Using dual-channel can allow you to get the most out of your hardware and highly increase the data rate between your components and your RAM. Here we reveal to you some useful information and tips about dual-channel RAM memory.
What is dual-channel memory?
Some memory controllers provide a dual-channel for memory. The aim is to use the memory modules in pairs and combine the bandwidth, therefore, maximizing the system's capacity. You should also use identical memory sticks in pairs (in terms of frequency, capacity, and from the same brand if possible).
How to use dual RAM channels?
To use dual channels, you have to get a similar pair of RAM intended for use in your system.
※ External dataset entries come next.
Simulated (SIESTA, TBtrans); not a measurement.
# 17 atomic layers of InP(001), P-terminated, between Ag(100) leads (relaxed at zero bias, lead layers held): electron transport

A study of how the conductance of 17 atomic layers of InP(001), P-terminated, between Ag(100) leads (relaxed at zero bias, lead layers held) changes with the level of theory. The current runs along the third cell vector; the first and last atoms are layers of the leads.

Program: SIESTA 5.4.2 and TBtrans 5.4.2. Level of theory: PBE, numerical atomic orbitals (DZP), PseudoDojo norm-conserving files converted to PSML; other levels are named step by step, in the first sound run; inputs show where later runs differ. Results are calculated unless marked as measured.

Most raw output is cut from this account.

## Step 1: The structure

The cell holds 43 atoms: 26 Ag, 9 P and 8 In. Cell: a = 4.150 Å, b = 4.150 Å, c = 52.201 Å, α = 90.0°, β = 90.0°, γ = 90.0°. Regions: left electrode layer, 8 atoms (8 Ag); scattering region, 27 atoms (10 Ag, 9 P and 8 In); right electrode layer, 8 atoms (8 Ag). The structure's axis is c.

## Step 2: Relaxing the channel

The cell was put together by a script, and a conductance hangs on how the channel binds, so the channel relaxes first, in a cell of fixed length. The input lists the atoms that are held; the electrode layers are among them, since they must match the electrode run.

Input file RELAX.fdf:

Your motherboard has several RAM channels where your RAM sticks are plugged. Those channels are usually named A1, B1, A2, and B2 (for a motherboard with four channels). Read your motherboard manual as if you want to use dual-channel memory, you will have to plug your RAM sticks on the right channel to make them work properly. For example, if you have two RAM sticks, you will likely have to plug them into the A1 and B1 slots to use the dual-channel memory feature.
- The following frequencies of memory stick are compatible with dual-channel technology: DDR1600, 2100, 2700, 3200, and those with a higher frequency.
- When using a single RAM stick, location A1 must be configured in single-channel mode.
- When using 2 RAM sticks of different brands, paired slots must be configured in single-channel mode.
- To enable dual-channel mode, it is necessary to use 2 (identical) RAM sticks in the paired slots.
- If you want to use 3 RAM sticks of different brands, it is necessary to use two identical bars in the first group and the last one of any other brand but with the same frequency.
- On motherboards having both 2 DDR2 ports and 2 DDR ports, only DDR2 ports can be used.
- This manipulation can be considered an inexpensive update, increasing the life span of your PC.